It took a week plus, one to, record Stellar Karts sophomore album (which is conveniently named We can’t Stand Sitting Down) and it was barely a year after their debut. But now Stellar Kart has taken their time to make an album that was of better quality. As a result of that more than a few songs were cut because of Stellar Karts knack for making a few tracks that are a wee to repetitive. What left is a ten track album called Expect the Impossible.

Frontman Adam Agee cut down the amount of punk in their latest to allow for a more ‘80s pop rock style to attract more fans while keeping their old fans as well. It sounds like Stellar Kart has been taking lessons from Hawk Nelson on a couple songs, most prominently on the first and last tracks. The first single, “Jesus loves you” sounds like a cheesy remake of their previous hit “me and Jesus” in an attempt to recreated the success. And while the song did make it into the top five songs it didn’t have the same musical spark or lasting effect that “me and Jesus” had. The album overall, with a few exceptions, struggles with keeping the tune smooth as former albums, the result from making the pop rock a main piece of their music as opposed to the punk. “Innocent” is a fun up beat pop rock beat but it doesn’t sound cutting edge.

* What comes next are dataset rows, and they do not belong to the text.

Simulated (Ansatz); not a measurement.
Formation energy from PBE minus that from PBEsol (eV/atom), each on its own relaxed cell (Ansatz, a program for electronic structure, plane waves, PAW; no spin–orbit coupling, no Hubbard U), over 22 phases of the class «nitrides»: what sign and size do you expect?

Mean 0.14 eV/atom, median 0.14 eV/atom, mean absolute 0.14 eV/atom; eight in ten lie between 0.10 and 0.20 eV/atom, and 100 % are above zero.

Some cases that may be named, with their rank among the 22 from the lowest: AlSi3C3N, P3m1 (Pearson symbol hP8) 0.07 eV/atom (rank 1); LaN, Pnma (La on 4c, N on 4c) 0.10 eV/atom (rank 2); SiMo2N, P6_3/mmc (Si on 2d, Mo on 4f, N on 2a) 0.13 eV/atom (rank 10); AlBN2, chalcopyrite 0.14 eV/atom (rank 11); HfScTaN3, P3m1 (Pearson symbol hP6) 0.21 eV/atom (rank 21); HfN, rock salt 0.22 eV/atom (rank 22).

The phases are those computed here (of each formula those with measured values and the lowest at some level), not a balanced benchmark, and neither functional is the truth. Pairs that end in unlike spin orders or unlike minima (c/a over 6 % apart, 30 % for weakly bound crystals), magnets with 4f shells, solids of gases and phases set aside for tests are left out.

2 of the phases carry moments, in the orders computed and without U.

Unfortunately most of the songs follow a similar pattern of music which allows a individual song to stand on its own but “sunshine” and “automatic” sound very similar and neither are very compelling. The single “shine like the stars” starts like softly as if preparing for an explosion (funny that “I give up” starts that same way) and it does into the hardest song, but still edgy, on the album, and really the only one that can be called rock. the intro to “eyes” in snappy, and it’s just a prelude to a catchy song that flows very nicely. While the final song “letters” might have been preformed y someone more professional at doing ballads, the song is nice and Stellar Kart showed a lot of passion on it.

The lyrics have never been a source or real complexity for Stellar Kart, as their basic messages more often than not are too cliché. And while Agee says the lyrics are still ‘simple’ and ‘direct’ they do seem to have a little more on their stuff than ‘life is good/ eternal life is better’. While “Innocent” brings up an interesting point (‘I know why the good old days are gone/Cause everyone just tolerates what's wrong’), “Jesus Loves you” isn’t nearly as weak or repetitive as the title suggests. One of the few songs in Christian music that considers prayer, “pray” encourages prayer, plus “i give up” is all about sacrifice for God. Stellar Kart may not be Relient K when it comes to witty writing but there are a few amusing lines like ‘I surrender/ I’m raising my white flag’ (“I give up”) and ‘sure as a Phoenix sun rise/ and the Yanks in the playoffs every year’ (“automatic). Not so many clichés this time around but still there are some weak points like “the right one” and “sunshine” (‘hey you are my sunshine/on a rainy day it will be okay’). “letters” is also a nice addition.

Agee wanted something for everyone including sounds from Linkin Park and Simple Plan. But that really didn’t bleed through as their quality wasn’t even close to them or their Christian peers like Hawk Nelson, Eleventyseven, or Everyday Sunday. After three albums Stellar Kart should be passed the stage that they have been in for a while now, and while the lyrics are more advanced the music and themes are a little subpar on Expect the Impossible.